Good news: Righting our wrongs
With the truth about the abuse of Aboriginals now part of the public record, Canada is getting serious about the reconciliation part. On Thursday, the Manitoba government apologized for its role in the Sixties Scoop, which saw more than 20,000 Indigenous children swept from their communities and adopted out. Then, on Monday, Alberta Premier Rachel Notley apologized for the province’s failure to take a stand against the residential school system, and joined the call for a public inquiry into murdered and missing Indigenous women. If we keep this up, Indigenous Canadians might believe their relationship with the rest of the country has at last reached a turning point.
Bad news: Less talk, more rock
Pope Francis’s recent warnings about the dangers of unfettered capitalism and climate change aren’t exactly new, although they do reinforce the notion that global solutions will require far more moral fibre and shared sacrifice than has so far been displayed by politicians. However, the Pope’s call to action might have found a more receptive audience if the Catholic Church had shown more capacity to address its own problems, including its views on homosexuality, contraception and women being ordained as priests (just last week, the Pope rejected the idea of appointing women to Vatican leadership roles). Talk is cheap—even when it comes from on high.
Good news: Hometown proud
Another terrific week in the FIFA Women’s World Cup started with fans packing BC Place stadium to its concrete gills for a match between the U.S. and Nigeria (result: Yanks 1, Nigeria nil). Then came Canada’s 1-0 win over the Swiss, which punched the team’s ticket to the quarter-final and gave this country just its second win at a World Cup knockout stage. This too played out before 54,000 fans at BC Place—all while the corruption scandal in soccer’s highest circles rages on. More proof that the game is so much more than FIFA.
Bad news: Skimming the fat
An “unprecedented” demand for high-fat butter and cheese is creating an ocean of unwanted skim milk. Officials at the Dairy Farmers of Ontario say 5.4 million litres of excess skim milk was produced last month. Some 800,000 litres of that was dumped into farm manure pits. Normally that surplus would at least be dried and sold as animal feed. Or, better yet, in a system without strict management of price and supply, prices would drop, demand rise and consumers would ultimately benefit. Yes, you can cry over spilled milk.
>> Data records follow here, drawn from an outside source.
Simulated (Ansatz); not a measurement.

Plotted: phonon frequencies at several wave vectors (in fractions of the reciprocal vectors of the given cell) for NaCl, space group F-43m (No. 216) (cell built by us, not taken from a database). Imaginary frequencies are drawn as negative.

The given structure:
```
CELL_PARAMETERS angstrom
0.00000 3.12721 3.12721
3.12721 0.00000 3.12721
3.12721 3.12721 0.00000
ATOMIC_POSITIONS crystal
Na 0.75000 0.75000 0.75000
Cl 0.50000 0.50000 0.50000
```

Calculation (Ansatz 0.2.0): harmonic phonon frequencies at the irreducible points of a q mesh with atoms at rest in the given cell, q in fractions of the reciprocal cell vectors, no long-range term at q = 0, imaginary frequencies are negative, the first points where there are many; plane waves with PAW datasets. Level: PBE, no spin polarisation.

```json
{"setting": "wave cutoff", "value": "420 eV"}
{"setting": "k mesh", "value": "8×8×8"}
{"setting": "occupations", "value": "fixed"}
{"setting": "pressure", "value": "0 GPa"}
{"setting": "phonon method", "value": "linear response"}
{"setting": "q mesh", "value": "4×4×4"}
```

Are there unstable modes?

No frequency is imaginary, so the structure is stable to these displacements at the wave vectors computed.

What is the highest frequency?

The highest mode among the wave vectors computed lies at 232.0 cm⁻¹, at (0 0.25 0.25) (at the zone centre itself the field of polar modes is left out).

Bad news: Boots on the ground? Maybe not
Relief was almost palpable last month in Surrey, B.C., when Ottawa announced funding for an additional 100 RCMP officers to help cope with a recent rash of gang shootings. But where is this red-coated cavalry? The Conservative government claims 20 officers have already arrived, but no one else—not the city of Surrey, nor the local MP, nor the RCMP itself—seems to be able to find them in head counts. So much for what was billed at the time as more “boots on the ground.” If they’re there, they’re worn by the world’s lightest-footed cops.
Good news: Cuba joins the digital world
More than 35 government-run “computer centres” in Cuba will soon be equipped with WiFi, and the cost of access will be more than halved to just US$2 per hour. It represents another step to reconnect the island with the rest of the world—a process that began earlier this year with U.S. President Barack Obama’s historic meeting with Cuban President Raúl Castro. It may also mean more fans for Taylor Swift, the Internet’s reigning queen, who this week got the world’s most valuable company—Apple—to change its online music-streaming policy with a single Tumblr post.
Bad news: The walking (and texting) dead
You see them everywhere (though they don’t see you): digital zombies thumbing smartphones. They clog pedestrian traffic, thumb blindly while crossing roads, bump into lampposts and wind up in emergency wards. Utah Valley University has wisely determined that what can’t be curtailed can be controlled. The staircase in its new Student Life and Wellness Centre has three lanes: walking on the left, running in the centre and texting on the right. Now if someone sends students a text perhaps they’ll pick the right line.
Good news: I can has happiness?
Could this be the key to happiness: eating pickles while watching cat videos? Probably not, but two studies offer food for thought. Researchers at the College of William & Mary and the University of Maryland found students who eat fermented probiotic-rich foods like pickles, sauerkraut, kimchi and yogourt had healthy guts and less “social anxiety.” And a study in the journal Computers in Human Behavior finds watching some of the two million cat videos on YouTube boosts energy and feelings of happiness. Productivity, however, goes out the window.